As machine learning is becoming more mainstream (well that’s already long past I guess) more and more teams who are new to ML are attempting to run data science projects. One of the most common mistakes is to think that ML is “just another library” so that people are approaching a data science project like a software engineering project.
Why is this a problem? In software engineering, we’re used to be able to create a solution that will work by thinking based on specs in most cases. This works because you can predict how things will fit together.

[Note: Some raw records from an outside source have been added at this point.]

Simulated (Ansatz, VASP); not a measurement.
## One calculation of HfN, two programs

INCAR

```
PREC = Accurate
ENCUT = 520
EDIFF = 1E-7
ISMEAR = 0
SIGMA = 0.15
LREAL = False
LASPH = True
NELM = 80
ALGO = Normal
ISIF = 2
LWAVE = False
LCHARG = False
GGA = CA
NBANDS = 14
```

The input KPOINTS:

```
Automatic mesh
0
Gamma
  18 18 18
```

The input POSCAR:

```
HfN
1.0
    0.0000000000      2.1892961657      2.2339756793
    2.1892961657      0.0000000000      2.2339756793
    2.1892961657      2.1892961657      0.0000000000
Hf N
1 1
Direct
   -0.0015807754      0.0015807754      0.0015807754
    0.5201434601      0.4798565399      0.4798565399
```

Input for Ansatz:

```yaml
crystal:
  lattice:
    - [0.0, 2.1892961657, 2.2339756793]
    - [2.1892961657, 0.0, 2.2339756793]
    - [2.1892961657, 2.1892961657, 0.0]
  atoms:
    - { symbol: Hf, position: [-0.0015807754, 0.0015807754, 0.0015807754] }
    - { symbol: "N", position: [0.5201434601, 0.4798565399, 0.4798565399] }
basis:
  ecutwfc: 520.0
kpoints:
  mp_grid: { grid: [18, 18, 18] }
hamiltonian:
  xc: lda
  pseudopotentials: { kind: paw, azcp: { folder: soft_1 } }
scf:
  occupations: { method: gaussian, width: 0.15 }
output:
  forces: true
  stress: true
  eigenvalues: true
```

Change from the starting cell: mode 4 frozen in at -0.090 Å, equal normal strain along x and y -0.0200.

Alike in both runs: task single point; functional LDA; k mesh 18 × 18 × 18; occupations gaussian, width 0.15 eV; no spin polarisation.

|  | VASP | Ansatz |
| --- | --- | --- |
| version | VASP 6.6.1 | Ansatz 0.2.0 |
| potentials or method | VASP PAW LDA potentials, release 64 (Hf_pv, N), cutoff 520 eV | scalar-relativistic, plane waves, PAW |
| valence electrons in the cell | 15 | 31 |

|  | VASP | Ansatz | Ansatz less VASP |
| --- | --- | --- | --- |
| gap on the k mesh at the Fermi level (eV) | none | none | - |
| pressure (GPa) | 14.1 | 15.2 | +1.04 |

Let’s say someone tells you to write a service that stores metrics for machine learning runs. Given an idea of the data you want to store and ways to retrieve it, you can more or less design the solution on a piece of paper using some SQL database, setting up this and this table, adding these indices, building a REST interface in your favorite programming language etc. There might be things you have to look up, but these will be minor things that won’t change the overall architecture.
Especially if you did it in the past, you can do this with high accuracy, even taking things into account like “We should be fine if we use Postgres, with this amount of data, I’ve never seen queries take longer than 100ms.”
Your Data Will Always Be Unique
The fundamental difference to a data science project is that your data will always be unique, and whether your method works well or not depends ultimately on your data. Existing solutions, tutorials, papers, etc. will give you an idea of what worked on similar data, but you’ll always have to check whether the solution works on your data set, and tweak it to improve it.
My main recommendation and the first step to making projects more “data science-y” is to write a test harness that takes whatever model you have trained and runs and evaluates it on a test dataset. This closes the loop and also gives you the autonomy to try out things for yourself. In a way, it is the ultimate democratization of AI! You don’t need an expert to tell you whether your solution is good, your data will tell you.
The Ultimate Instance of Test Driven Development
A different way to think about this is to see ML as the ultimate instance of test driven development. In TDD, the idea is to put your specification into unit tests, and write them first, and then write the actual piece of code till it passes all your tests.
The advantages are having “specs as code” and an automated and quick way to see whether your code works.
The difference between TDD and ML is that in TDD test cases are written by humans, and there is a certain art to getting it right. You need to obviously have cases that specify what you want, but you also want to cover corner cases, and error cases. There also exists tools that automatically generate test cases randomly, called property-based testing, for example Hypothesis, or clojure’s specs library allows you to generate random parameter instances for functions.
Now ML is like TDD but instead of carefully designing the test cases, you just collect a lot of examples of inputs and desired outputs, almost like asking a bunch of people “what do you want the program to do?”
|Test Driven Development||Machine Learning|
|specs as automated tests||specs are given as concrete input/output examples that have been measured or collected|
|tests all green means the program works as desired||evaluation gives you an objective measure to automatically compare approaches.|
|percentage of tests passed||some loss function that fits your problem (accuracy, Area under ROC curve, precision/recall, F-Score, etc.)|
You Can Overfit in TDD, Too
This analogy also sheds some light on concepts like overfitting. In ML is that you’ll want a method that does not overfit but generalizes well. Overfitting means that you get a bit too committed to the training examples, and then on new data you won’t predict a good value.
For TDD, the equivalent of overfitting would be just do a big switch statement over exactly the input values which are in the tests and return the desired outputs. Of course you wouldn’t do that because as humans we understand that the goal is to find a general solution which works for the test cases, but also beyond.
The same is true for ML and is usually achieved through regularization (preferring solutions that are simpler), or by choosing the underlying class of models (for example linear functions), so that there is some structure in the solution.
Take the Time and Write Automated Tests, First
So next time you start on a data science project, take the time and set up a test harness, think about your data, how you want to evaluate how well it works. Automate as much as you can, so that if you want to try out a new idea you can focus on adding the feature processing, or the model, and then everything else, training, evaluating, creating reports, storing the code version, etc. should work at the press of a button. This will significantly speed up the exploratory work required to find a good solution for your data.